You might be in for an amazing surprise!

JSON Specification

The JSON standard, as defined in RFC 8259 describe Numbers as follow:

A number is represented in base 10 using decimal digits. It contains an integer component that may be prefixed with an optional minus sign, which may be followed by a fraction part and/or an exponent part. Leading zeros are not allowed. .... This specification allows implementations to set limits on the range and precision of numbers accepted.

This simplicity can lead to inconsistencies when exchanging data across different programming languages. Each language interprets numbers slightly differently, which can affect both the size and precision of these values. It's like translating the same phrase into multiple languages - the core idea remains, but the details might vary slightly from one language to another.

For instance, a number that is perfectly valid and accurately represented in one language could be misinterpreted or result in precision errors in another. This is particularly relevant when dealing with large numbers or numbers that require high precision, such as financial calculations.

The pitfall

A classic example is the interaction between a Go backend and JavaScript frontend using JSON as the data interchange format.
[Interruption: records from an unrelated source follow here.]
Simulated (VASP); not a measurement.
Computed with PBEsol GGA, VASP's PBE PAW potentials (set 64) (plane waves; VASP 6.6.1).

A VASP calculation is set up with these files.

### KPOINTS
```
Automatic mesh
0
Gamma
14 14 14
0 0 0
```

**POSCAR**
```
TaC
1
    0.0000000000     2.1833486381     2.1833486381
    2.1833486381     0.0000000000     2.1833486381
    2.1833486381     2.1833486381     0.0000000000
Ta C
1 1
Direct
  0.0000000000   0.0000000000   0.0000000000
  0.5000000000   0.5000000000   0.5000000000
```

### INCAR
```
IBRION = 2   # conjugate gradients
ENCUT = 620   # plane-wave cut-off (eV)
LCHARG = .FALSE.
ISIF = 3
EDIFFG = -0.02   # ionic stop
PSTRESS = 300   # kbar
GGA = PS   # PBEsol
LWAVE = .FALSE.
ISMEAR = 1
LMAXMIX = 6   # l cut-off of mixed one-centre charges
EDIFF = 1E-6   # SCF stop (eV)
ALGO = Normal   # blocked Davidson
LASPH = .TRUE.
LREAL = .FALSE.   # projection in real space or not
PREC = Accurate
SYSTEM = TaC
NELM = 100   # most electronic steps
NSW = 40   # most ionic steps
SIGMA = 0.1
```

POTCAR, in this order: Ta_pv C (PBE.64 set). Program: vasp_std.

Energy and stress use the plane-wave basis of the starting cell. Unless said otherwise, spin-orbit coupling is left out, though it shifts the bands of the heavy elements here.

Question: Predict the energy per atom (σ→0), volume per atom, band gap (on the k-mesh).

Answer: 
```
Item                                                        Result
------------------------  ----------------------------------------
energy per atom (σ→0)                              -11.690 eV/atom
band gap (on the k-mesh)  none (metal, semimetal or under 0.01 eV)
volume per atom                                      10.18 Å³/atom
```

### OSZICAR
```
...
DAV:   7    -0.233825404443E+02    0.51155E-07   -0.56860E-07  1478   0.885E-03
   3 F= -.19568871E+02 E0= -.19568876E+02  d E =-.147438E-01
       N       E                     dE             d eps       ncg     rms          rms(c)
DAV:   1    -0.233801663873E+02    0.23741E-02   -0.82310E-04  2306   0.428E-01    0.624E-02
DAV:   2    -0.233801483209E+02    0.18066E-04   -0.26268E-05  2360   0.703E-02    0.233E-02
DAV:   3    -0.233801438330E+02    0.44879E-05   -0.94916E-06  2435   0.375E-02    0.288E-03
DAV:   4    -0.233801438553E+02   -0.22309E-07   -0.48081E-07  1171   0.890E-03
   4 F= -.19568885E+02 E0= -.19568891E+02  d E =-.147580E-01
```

In Go, an int64 type is often used to handle large integers, accommodating a wide range of values securely. However, when this int64 number is passed to a JavaScript frontend via JSON, the waters get murky. JavaScript represents numbers using the IEEE 754 double-precision floating-point format. This format has limitations, especially with integers larger than Number.MAX_SAFE_INTEGER in JavaScript, which is 253 -1.

To illustrate the potential pitfalls of JSON's numeric handling, let's consider a concrete example involving a large number. Imagine you have a Go backend that needs to send a large integer value to a JavaScript frontend. The JSON representation of this data might look like this:

{ "bigNumber": 9223372036854775807 } // Max int64 in Go

This number the maximum integer that can be represented by int64 in Go. When this JSON is processed by a JavaScript frontend, issues can arise. Let's look at what happens when this JSON is parsed in JavaScript:

const jsonData = '{"bigNumber": 9223372036854775807}'; 
const parsedData = JSON.parse(jsonData);
// 9223372036854776000
console.log(parsedData.bigNumber);

In JavaScript, due to its handling of numbers as IEEE 754 double-precision floating-point values, the bigNumber did not retain its original precision. The 9223372036854775807 passed from backend will get imprecisely parsed as 9223372036854776000.

Mechanics of IEEE 754

IEEE 754 is a technical standard describing the technical detail of floating-point arithmetic.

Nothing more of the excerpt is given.